I loved Michael Lewis' book Moneyball when it came out back in 2003. Not just because I'm a baseball fan, but because it is a fascinating look at how breaking old thinking and applying new metrics can improve efficiency and generate better results.
Moneyball was written about baseball. It shows how the Oakland A's took an analytic approach (see sabermetrics) to evaluate players when everyone else was going off hunches and generalized stats. The A's were a small market team with a limited budget. To compete, they had to be smarter. They stopped thinking about buying players and focused on buying runs. By making decisions based on organizational productivity, they built a winning team at a fraction of the cost.
Some have called this the best book on marketing that's not about marketing. I'm one of them. Articles and posts applied the principles of the book to the concept of "Moneyball Marketing" where new technologies enable marketers to be smarter about their media planning and optimization. At the time the book came out, paid search was changing digital media and the new science of marketing was becoming just as important as the art.
Now its 8 years later and a feature film about the book is coming out next month. (see the trailer, it looks real good) Everyone is talking about Moneyball again, but a lot has changed in that time. Most baseball teams now have sabermetric analysts on staff and marketing departments are driven by ROI analysis.

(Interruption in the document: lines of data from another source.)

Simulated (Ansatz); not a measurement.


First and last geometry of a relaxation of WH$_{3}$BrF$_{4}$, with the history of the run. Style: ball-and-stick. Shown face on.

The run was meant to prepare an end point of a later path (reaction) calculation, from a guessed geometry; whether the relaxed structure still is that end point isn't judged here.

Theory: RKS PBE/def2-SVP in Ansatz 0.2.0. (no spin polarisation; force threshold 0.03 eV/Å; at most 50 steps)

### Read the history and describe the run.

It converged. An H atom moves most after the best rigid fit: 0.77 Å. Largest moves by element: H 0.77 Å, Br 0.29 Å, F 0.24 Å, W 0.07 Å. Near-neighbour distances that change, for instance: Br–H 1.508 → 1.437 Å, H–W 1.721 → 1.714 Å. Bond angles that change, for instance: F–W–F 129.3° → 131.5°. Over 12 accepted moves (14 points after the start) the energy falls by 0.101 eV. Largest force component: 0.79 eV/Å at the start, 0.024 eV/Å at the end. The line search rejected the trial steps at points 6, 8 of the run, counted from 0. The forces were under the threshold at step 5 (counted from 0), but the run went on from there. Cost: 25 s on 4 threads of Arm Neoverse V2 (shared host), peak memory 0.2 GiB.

But why don't more companies take the same approach to marketing in social media?
There are a million ways marketers can spend a lot of time and money in social media. New platforms and tools are popping up, existing ones are evolving and there are communities on just about every niche topic. Consumers are just as varied. Many follow brands quietly, other are looking for freebies, while some can be valuable and influential advocates for your brand.
Without reliable analysis, how do you determine where to spend your time and money? A lot of companies do it based on their gut, personal comfort levels and general metrics without a lot of meaning. The fact is tools and practices are in place for measuring advocacy, sales volume and ROI.
These are the Moneyball metrics of social media marketing. Focusing on these measurements will improve your marketing efficiency and generate more sales wins.